Step 1: Navigate to variables(or press V) in your webflow Designer

Step 2: Click the “+ New Variable” button. and choose color from the dropdown.

Step 3: Enter color/text-primary as the name of your variable, and choose the color from the color picker. Naming it this way will put the variable ‘text-primary’ under the folder ‘color’. This allows you to organise your variables properly.

Step 4: Congrats! you’ve made your first variable. Repeat this process and make variables for text-secondary and background.

creating your first variable on Webflow

Applying Variables to Elements

Now that your variables are defined, it’s time to apply them to your website.

Step 1: Select the element you want to style. This could be text, a button, a background, or any other element.

Step 2: Go to the Style panel (or press S) on the right-hand side of the Webflow Designer.

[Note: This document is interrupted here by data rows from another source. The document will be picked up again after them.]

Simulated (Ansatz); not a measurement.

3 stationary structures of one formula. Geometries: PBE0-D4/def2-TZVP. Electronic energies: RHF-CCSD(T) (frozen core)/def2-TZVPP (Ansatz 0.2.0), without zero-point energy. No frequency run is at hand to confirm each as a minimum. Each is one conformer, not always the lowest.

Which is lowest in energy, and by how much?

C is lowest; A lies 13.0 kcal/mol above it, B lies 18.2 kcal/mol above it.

Step 3: To change the text color, go to the Typography section, click on the color field, and select the text-primary variable from the color picker.

Step 4: For the background color, go to the Backgrounds section, click on the color field, and choose the background variable.

Step 5: Do the same for rest of the classes that need to have same text and background colors.

applying variables to elements

Great! You have connected your website colors with variables. But there’s nothing special about it yet, right?

But let’s say you want to change the primary text color from black to blue throughout the website, on all headings, buttons, and content.

To do this in a normal scenario, you’d need to update the color on all heading classes, button classes, paragraphs, or parent classes wherever you had assigned a text color. That would take a lot of time.

Not this time! Now that you’ve connected everything with the variable text-primary, you only need to change the value of text-primary on the variables panel, and it’ll update on your entire website, across all classes.

This is the power of Variables.

updating a variable in Webflow

You can create, apply and update variables in the same way for font sizes, spacings, paddings, card radiuses, and even interactions. The possibilities are truly endless here.

Managing variables in your projects

Now that you understand how to work with variables, let’s take it up a level. To make your projects better organized, and easier to manage & scale, there are a few techniques that you can use. We’ll show them to you here -

Organizing Variables into Groups

Creating and managing variable groups will help you keep your project organized and ensure that you can quickly find and update any variable when needed.

When naming your variable, use a clear and descriptive naming convention that includes a group name. For example, color/text-primary and color/background that we used earlier, will automatically organize your variables into a "color" group with nested variables.

Once you’ve organised your variables, it should look something like this.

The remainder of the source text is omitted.